Cody's love is all reserved for Ma (Margaret Wycherly). Mothers of hoods were portrayed as sweet, unconditionally loving immigrant women in the earlier gangster films, but this mother is one tough cookie. If she were a man, she'd probably have her own gang. As it is, she's the real brains of the outfit. She advises Cody on strategy, evades police pursuits and praises Cody's cleverness for thinking up a way to not take the rap for the train job. It's her gang as much as his. "Ma" recalls Ma Barker, and that's who she resembles as an inner part of the gang.
On his part, Cody worships her in an intense, obsessive way. He also gets severe headaches that send him into a sort of fugue state that only Ma can get him out of. The movie doesn't delve deeply into this, but offers some clues, noting that his seizures began as he faked headaches in order to get attention from his mother, then they became real. Treasury Agent Philip Evans (John Archer) notes, "His mother's been the prop that's held him up.. He's got a fierce, psychopathic devotion for her". It's a unique situation in a gangster film and adds an extra layer of complexity to Cody's makeup.
Evans decides to send Agent Hank Fallon, posing as convict Vic Pardo, to get close to Cody and find out who "The Trader" is. The Trader exchanges hot, stolen bills for fresh ones on the European black market and also has a hand in planning the heists. This adds more suspense as there are a number of tense moments when Fallon risks being exposed. There's also a lot of showing off the new technology of the time, technology that looks quaint now but must have wowed the audience in 1949; imaging being able to track the location of a moving car with absolute precision. Cody and the gang had no idea what they were up against.

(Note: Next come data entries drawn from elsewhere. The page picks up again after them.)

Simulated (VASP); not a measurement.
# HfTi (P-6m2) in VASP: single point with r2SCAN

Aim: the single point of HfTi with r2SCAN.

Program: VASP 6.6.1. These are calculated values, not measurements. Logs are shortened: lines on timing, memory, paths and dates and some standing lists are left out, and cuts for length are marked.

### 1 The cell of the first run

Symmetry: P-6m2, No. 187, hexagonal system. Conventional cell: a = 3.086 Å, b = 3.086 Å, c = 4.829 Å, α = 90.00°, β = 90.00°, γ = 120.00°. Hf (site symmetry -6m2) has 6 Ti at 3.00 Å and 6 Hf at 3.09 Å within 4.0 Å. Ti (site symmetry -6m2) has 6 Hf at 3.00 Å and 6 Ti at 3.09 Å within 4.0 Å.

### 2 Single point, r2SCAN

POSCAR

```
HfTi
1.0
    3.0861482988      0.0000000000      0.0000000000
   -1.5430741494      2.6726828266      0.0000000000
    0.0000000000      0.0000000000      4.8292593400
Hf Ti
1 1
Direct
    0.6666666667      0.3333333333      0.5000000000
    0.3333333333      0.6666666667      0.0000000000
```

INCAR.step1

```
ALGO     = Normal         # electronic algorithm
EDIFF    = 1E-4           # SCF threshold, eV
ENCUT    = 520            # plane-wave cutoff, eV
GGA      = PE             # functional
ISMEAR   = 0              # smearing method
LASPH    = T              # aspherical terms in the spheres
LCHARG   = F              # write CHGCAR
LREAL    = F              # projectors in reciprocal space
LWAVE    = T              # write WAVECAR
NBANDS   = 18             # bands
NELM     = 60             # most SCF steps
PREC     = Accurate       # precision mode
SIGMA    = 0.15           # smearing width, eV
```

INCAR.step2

Everyone involved is absolutely excellent. Raoul Walsh was known for keeping movies straightforward and direct, and he does that here, with not a moment of the nearly two hour film dragging. An example is when Cody starts to tell his gang the story of the Trojan Horse; the camera cuts away long before he's finished because the director knew everyone knew how it went. Virginia Mayo, who was often used only decoratively, showed she could really create a devious character and could shift emotions and facial expressions in a second. Edmund O'Brian also has a plumb role here as the man who has to work his way into the confidence of a paranoid.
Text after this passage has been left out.